Page breaking

When generating print output, you may find that some pages break in awkward places in your text flow. Because DocBook XSL is a batch processing system, you can't just visually adjust page breaks by adding blank lines in your file as you can with a word processor. Even if you were to insert empty paragraphs to add space, those empty lines might be out of place if you edit your content and repaginate.

The DocBook DTD does not contain any elements or attributes that control page breaking. Most people mistakenly assume the pagebreak element would create a page break. But it was created to record where there was a page break in a legacy document before it was converted to DocBook XML, and it does not generate a page break.

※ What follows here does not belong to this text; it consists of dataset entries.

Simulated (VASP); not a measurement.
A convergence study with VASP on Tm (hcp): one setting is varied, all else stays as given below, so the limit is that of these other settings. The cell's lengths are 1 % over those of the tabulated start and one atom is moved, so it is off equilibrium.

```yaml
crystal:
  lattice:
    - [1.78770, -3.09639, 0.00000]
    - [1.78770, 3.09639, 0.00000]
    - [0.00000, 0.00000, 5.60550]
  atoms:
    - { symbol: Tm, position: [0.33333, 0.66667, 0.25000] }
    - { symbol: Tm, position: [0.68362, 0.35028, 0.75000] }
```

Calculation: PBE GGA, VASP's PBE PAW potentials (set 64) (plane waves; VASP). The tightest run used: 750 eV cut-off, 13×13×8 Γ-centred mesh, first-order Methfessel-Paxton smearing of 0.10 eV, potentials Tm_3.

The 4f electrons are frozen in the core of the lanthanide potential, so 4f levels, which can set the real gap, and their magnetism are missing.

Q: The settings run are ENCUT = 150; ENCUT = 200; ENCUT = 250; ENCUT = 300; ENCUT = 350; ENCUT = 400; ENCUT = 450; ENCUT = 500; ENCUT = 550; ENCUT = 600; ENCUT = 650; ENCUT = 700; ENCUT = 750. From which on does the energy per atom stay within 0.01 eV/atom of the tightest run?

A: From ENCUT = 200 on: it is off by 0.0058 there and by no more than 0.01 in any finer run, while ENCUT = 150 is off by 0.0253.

The DocBook XSL stylesheet tries hard to prevent bad page breaks in print output. It assigns keep-together properties to some output blocks, which prevents insertion of a page break within the block. For example, a table with this property will be pushed to the next page if the whole table doesn't fit at the bottom of a page. For other blocks the stylesheet adds a keep-with-next property to keep the block with the following block. This is useful for section titles so they don't appear at the bottom of a page with nothing after them.


The current version of FOP (0.20.5) does not support these keep properties except in table rows.

Automatic page breaking is great when it works, but it doesn't always produce aestheically pleasing pages. There are times when the author needs to assist the formatter in page breaking. Since page breaking applies only to print output, the stylesheet supports several dbfo processing instructions to let the author provide help in page breaking.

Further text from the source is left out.